We had just arrived at my friend's house, and I announced myself through saying, "I'm home." My friend's dad said, "Welcome back...I guess." While no one thought much of it, his utterance resonated with me. It proves to be more true every-time I come back for a break.
I can call Los Angeles home, but in reality for the last 3 years Geneva, NY has been my residence.
When I talk about school, I'm constantly smiling. I am well too aware of the rose colored glasses I wear when sharing my anecdotes. But, the truth is that whether I genuinely like HWS or I've made the best of my situation, in less than a year I'll be on the steps of Coxe Hall grabbing the diploma that equated to 4 years of hard sacrifices.
I've recently worked out something harder than moving away from home. Moving away from the person you used to be. I used to think that I really knew myself. However, we are always in the process of becoming. And I have become a version of myself that is hyper focused, sharp, and also sometimes erratic. One of my strengths is how I can go from 0 to 100 in .5 seconds. It can also be my greatest weakness. I can get passionate about something so quickly. Yet, I can also jump off ship before we even hit the ice berg. It's been my time at HWS that has helped me realize this fury that is double sided.

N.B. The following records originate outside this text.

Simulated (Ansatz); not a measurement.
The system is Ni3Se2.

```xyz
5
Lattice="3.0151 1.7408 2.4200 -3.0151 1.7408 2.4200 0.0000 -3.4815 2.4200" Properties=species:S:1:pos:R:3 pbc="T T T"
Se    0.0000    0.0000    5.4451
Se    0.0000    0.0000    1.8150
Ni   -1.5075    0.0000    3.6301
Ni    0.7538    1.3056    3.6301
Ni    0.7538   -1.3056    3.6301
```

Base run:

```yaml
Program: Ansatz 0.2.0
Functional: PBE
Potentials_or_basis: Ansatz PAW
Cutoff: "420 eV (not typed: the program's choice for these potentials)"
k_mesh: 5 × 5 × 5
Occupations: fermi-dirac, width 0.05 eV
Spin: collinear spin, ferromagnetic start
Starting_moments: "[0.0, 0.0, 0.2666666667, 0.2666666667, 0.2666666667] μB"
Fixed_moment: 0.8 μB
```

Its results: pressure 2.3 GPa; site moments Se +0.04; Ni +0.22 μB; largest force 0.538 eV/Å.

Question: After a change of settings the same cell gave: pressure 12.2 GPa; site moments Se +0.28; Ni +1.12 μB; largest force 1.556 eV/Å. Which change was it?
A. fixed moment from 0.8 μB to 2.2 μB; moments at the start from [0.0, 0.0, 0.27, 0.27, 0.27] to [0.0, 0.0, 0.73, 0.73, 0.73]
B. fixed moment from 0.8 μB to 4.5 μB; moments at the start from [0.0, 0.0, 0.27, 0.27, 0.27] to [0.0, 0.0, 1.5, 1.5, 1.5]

In talking with a close friend, I know that I have a lot of potential to do amazing things in life. And I also have the potential to crash and burn if I'm not ready.
So here's to a summer where No Chill Will gets some chill. Because, we all have to grow up eventually.
April has arrived, and not only is the world blessed knowing that my birthday is approaching, but it's also formal szn here at HWS. Spring was supposed to spring, and it did for a day, for like an hour. Regardless, we're still rallying regardless of the risk of frost bite. Silly bands may have gone out of style but #YOLO lives on!
This spring, I have had the fortune of finding my way into an amazing friend group that I can declare as squad goals. From my fellow juniors, to the seniors suffering from the scaries, and even the sophomores and first years whose names I'm learning, this spring has been such an engaging one. I've not only come back to make new friends, but most importantly I strengthened some. Being able to know that I'm only a text away from finding a friend is a sentiment that I missed for almost 3 years since I got to college. Thanks to all my friends this spring, I feel like Hobart is closer to being called home.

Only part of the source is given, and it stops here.